Best Of :: Sports & Recreation
As a rule, we snicker at anything resembling a religious experience -- particularly one that's being used as the center of a friend's birthday celebration. But when another guest insisted, "Oh, be a good sport," we rolled our eyes and went to the unusual fete -- at a labyrinth located behind the Franciscan Renewal Center.
It wasn't so bad. Peaceful, actually. Not that walking a labyrinth will change your life -- at least not in our book. Still, we did find it invigorating, in spite of our cynical selves. The act of walking a labyrinth is an ancient one, practiced by people for centuries. It is not a maze; there is no way to get lost. The journey of twists and turns through the labyrinth is thought to represent the journey through life. Some people say they find their god; others believe the act can heal.
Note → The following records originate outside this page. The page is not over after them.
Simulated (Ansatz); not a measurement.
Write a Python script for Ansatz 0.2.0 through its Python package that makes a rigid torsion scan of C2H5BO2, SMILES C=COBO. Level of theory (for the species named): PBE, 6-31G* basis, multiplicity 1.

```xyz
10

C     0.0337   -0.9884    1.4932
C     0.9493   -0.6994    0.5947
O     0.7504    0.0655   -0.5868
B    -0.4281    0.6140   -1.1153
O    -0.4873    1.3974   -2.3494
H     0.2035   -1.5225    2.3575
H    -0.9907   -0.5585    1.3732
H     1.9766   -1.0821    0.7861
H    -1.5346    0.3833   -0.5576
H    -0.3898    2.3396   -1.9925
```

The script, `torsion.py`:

This particular labyrinth, located in a quiet patch of desert at the foot of Mummy Mountain, is constructed of river rocks; it is roughly the size of a small residential swimming pool. Each of the nine guests in our party took turns slowly walking between the rocks, winding around and around and ending up in the middle, where folks have left trinkets and notes scrawled on scraps of paper and business cards, à la Jerusalem's Wailing Wall. Then back again.
Maybe it was the beautiful, almost-spring day, maybe the company, maybe the labyrinth itself, but we felt happy and peaceful upon completing our short journey, which lasted no more than five minutes, round-trip. We didn't snicker once.
Around the outside of the labyrinth, people have used rocks to leave their own messages: "Love" -- "Peace" -- "Why not?"
Why not, indeed.
For a relaxing way to cool off on a hot summer afternoon, float down the Salt River with hundreds of your closest friends and Pantera fans.
White-water rafting this isn't. Instead, it's a relatively smooth ride (But watch out for those rapids!) to the relaxing tune of '80s hair metal.
Open May through September, the Salt River Recreation Center charges 10 bucks for an inner tube, bus ride to and from the Salt River and, as an added bonus, a rich sociological look at how John Q. Six-pack spends his leisure hours.
Just don't forget to buy an extra tube for your Styrofoam cooler of Natural Lite -- cans only, no bottles.
It's just eight miles north of U.S. 60 on Ellsworth Road, but this county park lets those short on time or thin on camping experience get away from it all. Usery Pass has 73 desert campsites, clean restrooms and showers and hiking trails for every experience level. (We recommend the Merkl Memorial Trail for a quick, easy walk, and the popular Wind Cave Trail for the heartier souls.)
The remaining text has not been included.